Jewish family among Vaca’s early setters

Sabine Goerke-Shrode


While many ethnic and religious groups came to California during the Gold Rush era, Jews made up a surprisingly small number among them.

Increasing anti-Semitism and economic hardships in Europe led many Jews to migrate to America, but most settled in large cities on the East Coast. Jewish culture depended largely on a closely-knit society, which could more easily be found in the cities.

The same pattern can also be found among those that ventured on to California. By 1851, only 200 Jews lived in Sacramento. A decade later, in 1860, their number had barely doubled to 500.

At the same time, the Jewish population of San Francisco numbered more than 5,000.

Most of these newcomers were men, typical for the early settlement years. Jewish families were few and even fewer outside major urban centers. It is therefore surprising to find a Jewish family among the early settlers in Vacaville.

In 1853, Moses Blum arrived in Vacaville. He had been born in Alsace, at that time a part of France, in 1830. Together with three brothers, he made his way to California around Cape Horn in 1849. He settled in San Francisco, where he met and, in 1853, married then-17-year-old Bertha Koschland, a recent German emigre.

During that same year, Moses and his two brothers opened a general store in a stone building on block 20 of downtown Vacaville, which they had purchased from E.F. Gillespie.

Their advertisement “For Goodness Sake Don’t Say I Told You That M. Blum, Vacaville, Cal., Keeps the Largest and Finest Stock of General Merchandise In The County!” became a well established feature in the Vacaville Reporter.

The business also gave credit and loans to cattle ranchers and fruit growers, at one time reportedly carrying $50,000 of receipts for the Pena and Vaca families alone.

The Blum brothers also handled fresh and dried fruit for local growers and, in the next generation, established a flourishing shipping business.

The coming of the railroad in 1868 offered exciting prospects for Vacaville’s citizen. They finally saw their chance to reach larger markets and made every effort to have the town connected to the California Pacific Railroad system.

On April 10, 1869, the Weekly Solano Herald reported that prominent citizens “Mason Wilson (President), Richard Thompson (Secretary), A.P. Bernard (Treasurer), A.C. Hawkins, G.B. Stevenson, William B. Davis, G.F. Barker, E.R. Thurber, Joshua Donaldson, M.R. Miller, Thomas J. Jeans and Moses Blum were last Saturday elected Directors of the Vaca Valley Railroad Company. ... ”

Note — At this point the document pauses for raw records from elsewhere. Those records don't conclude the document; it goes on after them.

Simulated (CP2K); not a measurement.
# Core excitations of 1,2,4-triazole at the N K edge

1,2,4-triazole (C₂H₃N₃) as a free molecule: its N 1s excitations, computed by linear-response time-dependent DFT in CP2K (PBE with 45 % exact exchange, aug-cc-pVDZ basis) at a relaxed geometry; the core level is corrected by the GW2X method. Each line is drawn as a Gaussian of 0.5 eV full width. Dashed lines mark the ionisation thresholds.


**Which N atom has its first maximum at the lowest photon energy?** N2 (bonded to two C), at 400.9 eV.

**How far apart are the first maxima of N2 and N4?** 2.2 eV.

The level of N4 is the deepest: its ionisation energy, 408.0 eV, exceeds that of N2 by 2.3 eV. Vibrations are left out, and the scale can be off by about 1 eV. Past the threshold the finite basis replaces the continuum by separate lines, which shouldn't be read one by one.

Blum remained a director for several years and seems to have been very successful in his enterprises. During the period from 1863 to 1874, the Suisun City newspapers listed affluent farmers, merchants and orchardists, nicknamed “Nabobs,” with an assessed income of more than $10,000. Twenty-eight Vacaville resident fell into this category, among them Jacob and Moses Blum.

It remains unclear whether the whole family, consisting of Bertha, Moses and eventually eight children, actually lived in Vacaville during their early years of marriage. They certainly did so by the year 1869, when their fourth child, Max, was born here on June 12.

In 1886, Moses Blum handed his business enterprises over to his two oldest sons, Jacob and Isador, and retired with Bertha to live in San Francisco.

Sometime in the late 1950s, the youngest daughter Edna, born in Vacaville on Jan. 4, 1878, remembered life in Rosedale Cottage, the family’s house at the corner of Merchant and Main Street. Her descriptions recaptured vividly the comfortable lifestyle of the late 19th Century. “Some of my fondest memories are of our home in Vacaville.

“The dining room was ... the center of family activities. Opening into the dining room were three doors. One entered from the front porch ... One led to the kitchen - the domain of Ling, the Chinese cook. ...

“The dining room itself contained - beside the table - the sideboard ... the couch under the window, and a small marble-topped table where a silver deposit pitcher stood - always filled with ice water for father’s sake. ...

“My mother and father often played pinochle at the dining room table…

“At the same table ... we often sat at night and shelled and ate shrimps that my father brought home from his trips to San Francisco. On the train coming back one day, he wondered why people moved away from him. The mystery was solved when he realized that he had Limberger cheese in his grip.

“The house originally consisted of three or four rooms and we jokingly used to say that a room was added each time a child was born. The house was bought from Spanish people named Pena. ...

“There was a large garden surrounding the house. In the front there were fig trees under which we had hammocks and lounging chairs. I remember especially a eucalyptus tree where I buried dead birds when I found them. In the side gardens were oleanders, rose bushes and other flowers. There was a stable yard and a barn with a horse and a cow. Opposite the kitchen there was a wash house. I can remember cheese maturing on the roof. Beneath was a cellar where we could go on hot days to escape the heat. ...

“A few years ago I made a visit to Vacaville, hoping to see the old house, but it had been torn down and replaced by something else. The town itself had grown very much. It still had the main business street, which is surrounded by very fine fruit orchards. There is now a penal institution there and the town is barely recognizable as the Vacaville of my early years.”